When the economy is in a temporary downturn, it’s important for the state to focus on the basics when it comes to spending. We should stop doing as many expensive, special projects until the cycle of the economy returns to a period of healthy growth.
Connecticut has one of the highest debt-per-capita of any state in the nation (we’re in the bottom four). The state government has been selling too many bonds for special projects in recent years. We need to consider the effect of debt maintenance on future budgets, and reduce the number of special project bonds that we sell.
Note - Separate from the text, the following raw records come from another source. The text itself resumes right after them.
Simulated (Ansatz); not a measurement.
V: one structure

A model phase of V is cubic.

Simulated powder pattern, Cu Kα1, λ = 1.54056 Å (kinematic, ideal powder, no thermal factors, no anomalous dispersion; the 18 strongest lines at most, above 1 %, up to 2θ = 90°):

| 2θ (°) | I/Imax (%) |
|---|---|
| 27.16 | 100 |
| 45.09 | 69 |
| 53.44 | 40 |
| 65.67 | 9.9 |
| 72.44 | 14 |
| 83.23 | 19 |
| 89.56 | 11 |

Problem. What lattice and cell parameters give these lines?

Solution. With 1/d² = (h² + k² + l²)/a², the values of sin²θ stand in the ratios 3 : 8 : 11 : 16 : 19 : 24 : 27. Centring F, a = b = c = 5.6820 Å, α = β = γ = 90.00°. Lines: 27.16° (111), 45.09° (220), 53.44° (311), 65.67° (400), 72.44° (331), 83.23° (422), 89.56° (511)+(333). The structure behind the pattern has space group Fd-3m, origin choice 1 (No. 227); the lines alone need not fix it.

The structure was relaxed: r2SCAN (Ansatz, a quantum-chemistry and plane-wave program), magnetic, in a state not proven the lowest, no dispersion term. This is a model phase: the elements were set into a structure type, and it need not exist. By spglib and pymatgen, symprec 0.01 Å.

In numbers: the state government has run up $16 BILLION dollars of debt, nearly an entire year's budget! This is despite the fact that we have a balanced budget requirement. Part of the problem is that bonds are issued by the Bonding Commission, a group appointed by the governor, and not accountable to the voters. We need to require that all bonds are voted on by the state legislature, up or down, so that elected officials are held responsible for the finances of our state. We also need our elected officials to be responsible, and address this problem. When is the last time you heard one of your representatives even mention our state debt problem?
Corporate Tax Loopholes:
Corporate tax rates have been greatly reduced in Connecticut since the 1990's. Only 3.6% of Connecticut's total state tax revenues came from corporate business taxes in 2003, less than a third of what it was in 1992. (In comparison New Jersey was 12%, Massachusetts was 7.6%, New York 5.2%.) I believe they have been cut too much, and that Connecticut corporations need to pay their fair share. Connecticut should enact reasonable corporate tax reform, similar to what was passed in recent years in New Jersey, that will not drive businesses out of Connecticut, but will raise corporate tax revenues to appropriate levels.